SLO-Aware Objective Scoring

The autotuner now supports sophisticated Service Level Objective (SLO) aware scoring with exponential penalties for violations and tiered enforcement (soft penalties vs hard failures).

Overview

The SLO-aware scoring algorithm enhances experiment evaluation by:

  1. Exponential Penalty Curves: Creates steep score increases near SLO boundaries

  2. Tiered Enforcement: Distinguishes between minor violations (penalty) and severe violations (hard fail)

  3. Multi-Metric Support: Monitors P50/P90/P99 latency, TTFT (Time to First Token), and TPOT (Time Per Output Token)

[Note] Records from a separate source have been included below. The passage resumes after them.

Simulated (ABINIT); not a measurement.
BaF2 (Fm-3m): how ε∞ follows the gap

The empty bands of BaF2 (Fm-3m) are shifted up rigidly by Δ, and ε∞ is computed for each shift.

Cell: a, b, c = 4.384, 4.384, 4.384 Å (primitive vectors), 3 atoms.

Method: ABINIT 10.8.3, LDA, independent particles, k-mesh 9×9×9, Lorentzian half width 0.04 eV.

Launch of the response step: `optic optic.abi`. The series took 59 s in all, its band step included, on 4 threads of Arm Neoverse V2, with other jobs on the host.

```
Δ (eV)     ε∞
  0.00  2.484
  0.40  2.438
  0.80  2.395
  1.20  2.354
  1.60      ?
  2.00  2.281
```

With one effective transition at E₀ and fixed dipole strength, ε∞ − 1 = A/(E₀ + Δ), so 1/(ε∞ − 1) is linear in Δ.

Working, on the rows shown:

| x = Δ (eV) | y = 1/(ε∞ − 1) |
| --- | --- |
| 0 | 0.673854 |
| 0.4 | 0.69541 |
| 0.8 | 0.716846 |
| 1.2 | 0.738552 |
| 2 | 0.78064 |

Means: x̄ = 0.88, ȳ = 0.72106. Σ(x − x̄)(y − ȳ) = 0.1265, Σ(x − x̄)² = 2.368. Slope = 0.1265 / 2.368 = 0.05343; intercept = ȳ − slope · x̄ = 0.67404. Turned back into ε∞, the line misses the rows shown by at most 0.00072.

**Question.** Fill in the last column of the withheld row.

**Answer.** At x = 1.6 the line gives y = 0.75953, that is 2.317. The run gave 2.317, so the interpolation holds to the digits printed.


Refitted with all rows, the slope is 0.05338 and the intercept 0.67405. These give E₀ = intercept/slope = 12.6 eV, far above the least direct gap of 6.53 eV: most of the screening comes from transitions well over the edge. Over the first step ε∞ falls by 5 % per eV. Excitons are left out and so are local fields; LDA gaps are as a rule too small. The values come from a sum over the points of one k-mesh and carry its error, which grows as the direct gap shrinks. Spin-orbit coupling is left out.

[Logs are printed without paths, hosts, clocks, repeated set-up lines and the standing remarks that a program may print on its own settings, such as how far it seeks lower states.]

  4. Configurable Per-Task: Each task defines its own SLO thresholds and weights

Mathematical Formula

Base Scoring Formula

final_score = base_objective_score × (1 + total_penalty)

Where total_penalty is the sum of all per-metric penalties.

Per-Metric Penalty Calculation

For each SLO metric that exceeds its threshold:

violation_ratio = (actual_value - threshold) / threshold  # Normalized percentage
penalty = weight × exp(violation_ratio / steepness)

Key Parameters:

  • weight: Penalty multiplier (higher weights = more important metrics)

  • steepness: Controls curve slope (lower = steeper penalties, default: 0.1)

Tiered Enforcement

  • Minor Violations (< fail_ratio): Exponential penalty applied to score

  • Severe Violations (≥ fail_ratio): Experiment marked as FAILED with score = ∞

Task Configuration

Add an optional slo section to your task JSON. All fields within the SLO configuration are optional - you can specify only the metrics you care about.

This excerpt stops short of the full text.